We don’t know for a fact the Cardassians are the ones in the wrong here in wanting the Maquis settlers gone, in fact that there was a treaty promising to give back those planets to them suggests that the Federation was the one in the wrong by allowing their citizens to settle there in the first place.
@53/waka: Yes, of course people can value a recently adopted homeland. I’m not saying they can’t. I’m just saying the Israelis and Palestinians are a poorly chosen analogy for that, because that’s not a recently adopted homeland. Something like the white settlers of the Americas or Australia would be a better analogy, although that’s complicated by the displacement of the indigenous peoples whose homeland it was first.
In all honesty both sides of the ‘Move on/Dig in’ argument make fair points, to the point where my only remark will be that it’s always easier to leave a rental than a home you built with your own two hands.
Lockdown Rewatch. This is a great Sisko episode, the Chemistry between Avery Brooks and Penny Johnson is rare in Trek and all their scenes together here are absolutely A + The Eddington story isn’t quite what it should have been for me and this mainly because of the way Eddington had been portrayed as a bit of a dick earlier in the series, I know they tried to pull that back a bit in Our Man Bashir but I have to say the very first time I saw this episode I guessed Eddington was going to be the traitor. However I agree his final speech is very good.

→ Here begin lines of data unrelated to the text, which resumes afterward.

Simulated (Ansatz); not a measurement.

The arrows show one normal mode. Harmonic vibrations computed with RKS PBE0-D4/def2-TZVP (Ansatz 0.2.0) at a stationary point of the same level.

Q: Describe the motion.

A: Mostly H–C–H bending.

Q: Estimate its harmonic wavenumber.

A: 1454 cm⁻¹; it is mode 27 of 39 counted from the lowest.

Not having seen this episode before but knowing future events in the series, I thought I knew how this episode was going to go. Sisko would investigate Kasidy, leading to a confrontation where everyone realizes Eddington is the traitor, and Kasidy gets mad at Sisko for doubting her. Imagine my surprise when it turns out she actually was smuggling supplies to the Maquis and ends up going to prison in the end. I wished this happened more often where knowing the outcome of later episodes led to incorrect assumptions of where a story was going.
I feel like every attempt to put the Maquis in the wrong basically fails due to the fact the Cardassian Union is based on the Nazis and the LESS evil influences for it are the British Empire at the height of its colonialism and Soviet Union. When faced against Space Nazis, it’s hard to state that the people fighting and blowing them up are in the wrong. But here’s the thing, even if you were to make that argument, it utterly falls apart and becomes LAUGHABLE on a show where the Bajoran resistance is given a free pass.
Because of course it should be. They’re fighting Space Nazis.
The thing is the Federation never cuts the colonists completely loose and treats them as Federation citizens, which they aren’t and don’t seem to consider themselves to be. Nechayez acts like they are, though. But the fact that they are fighting for their homes is an inconvenience for the Federation.
And let’s be honest, if you support the Federation in INSURRECTION it’s hard for you to support them going after the Maquis.
@59/CT Phipps: Just because your enemies are in the wrong doesn’t mean you can’t be equally in the wrong. It’s simplistic to think that every conflict has a good side and a bad side. On the contrary, it’s far too common for people who are victimized to become victimizers themselves, for victims of bigotry and persecution to practice bigotry and persecution against others, for revolutionaries who overthrow a tyrant to become just as tyrannical, or even worse. History is full of conflicts where both sides commit equal evils.
For that matter, it’s not uncommon in fiction either. Look at all the Batman villains who have sympathetic motives, who were driven mad or forced to extremes by the injustices inflicted upon them, but who are still villains because their methods are just as bad as the people they fight. What makes you a bad guy is what you do to others, not why you do it.
The difference between the Maquis and the Bajoran resistance is that the Maquis didn’t stop fighting when they had the option. In “The Maquis, Part II,” Sisko offered them a peaceful solution and they rejected it. That made them more like Ibudan in “Past Prologue” or the Circle terrorists in season 2 than like Kira or Shakaar. The difference is that they clung to terrorism an end in itself once it was no longer necessary as a means to an end. And in so doing, they probably made things worse in the long run by giving the Cardassians an excuse to go back to mistreating the colonists. There was plenty of wrong on both sides.
And no, the Cardassians are not based specifically on the Nazis. Yes, you can draw analogies between their death camps on Bajor and the Nazis’ death camps, but a lot of oppressive regimes have had death camps. Cardassia’s portrayal was based largely on Orwell’s 1984 and similar dystopian fiction, with resonances with the Stalinist USSR, North Korea, etc.
My only bone to pick with this excellent episode: WHERE THE HELL IS DAX?
After Sisko refuses her counsel in the ward room, we don’t see her for the rest of the the episode. She wasn’t on the Defiant when they went after the Xhosa, so the only way Eddington’s deception would’ve worked was if he knocked out Kira and Dax. She would be next in line to take command, not Reese.
I’ve never seen an explanation for this, nor have I seen anyone else point it out, so there’s a chance I’m being too nitpicky. What do you think?
It’s not this episode’s fault, but I’m genuinely surprised by how many fans take Eddington’s villain monologue at the end as if it’s a scathing and accurate critique of the Federation, rather than the motive rant of a terrorist with delusions of grandeur. I’m sorry, but if you think that a voluntary association of worlds built around shared ideals and values is somehow morally equivalent to forcibly injecting people with nanotechnology and deleting their individual personalities, I don’t even know how to begin explaining to you why you are wrong.